Write simple expressions that record calculations with numbers, and interpret numerical expressions without evaluating them. For example, express the calculation “add 8 and 7, then multiply by 2” as 2 × (8 + 7). Recognize that 3 × (18932 + 921) is three times as large as 18932 + 921, without having to calculate the indicated sum or product.
Use parentheses, brackets, or braces in numerical expressions, and evaluate expressions with these symbols.
Fluently multiply and divide within 100, using strategies such as the relationship between multiplication and division (e.g., knowing that 8 × 5 = 40, one knows 40 ÷ 5 = 8) or properties of operations. By the end of Grade 3, know from memory all products of two one-digit numbers.
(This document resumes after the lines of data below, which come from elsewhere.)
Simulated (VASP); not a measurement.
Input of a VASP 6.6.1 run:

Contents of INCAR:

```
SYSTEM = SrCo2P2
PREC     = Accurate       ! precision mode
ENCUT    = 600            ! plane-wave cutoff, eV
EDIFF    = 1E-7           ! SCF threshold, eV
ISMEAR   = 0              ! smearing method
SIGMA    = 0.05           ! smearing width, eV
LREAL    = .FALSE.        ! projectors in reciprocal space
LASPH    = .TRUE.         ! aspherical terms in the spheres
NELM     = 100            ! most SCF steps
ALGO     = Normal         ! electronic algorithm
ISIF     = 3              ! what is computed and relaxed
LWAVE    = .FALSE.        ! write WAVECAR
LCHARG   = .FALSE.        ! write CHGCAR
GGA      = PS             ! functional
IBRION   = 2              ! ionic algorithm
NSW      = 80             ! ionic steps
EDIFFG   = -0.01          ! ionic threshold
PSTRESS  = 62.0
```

Understand division as an unknown-factor problem. For example, find 32 ÷ 8 by finding the number that makes 32 when multiplied by 8.
Apply properties of operations as strategies to multiply and divide. Examples: If 6 × 4 = 24 is known, then 4 × 6 = 24 is also known. (Commutative property of multiplication.) 3 × 5 × 2 can be found by 3 × 5 = 15, then 15 × 2 = 30, or by 5 × 2 = 10, then 3 × 10 = 30. (Associative property of multiplication.) Knowing that 8 × 5 = 40 and 8 × 2 = 16, one can find 8 × 7 as 8 × (5 + 2) = (8 × 5) + (8 × 2) = 40 + 16 = 56. (Distributive property.)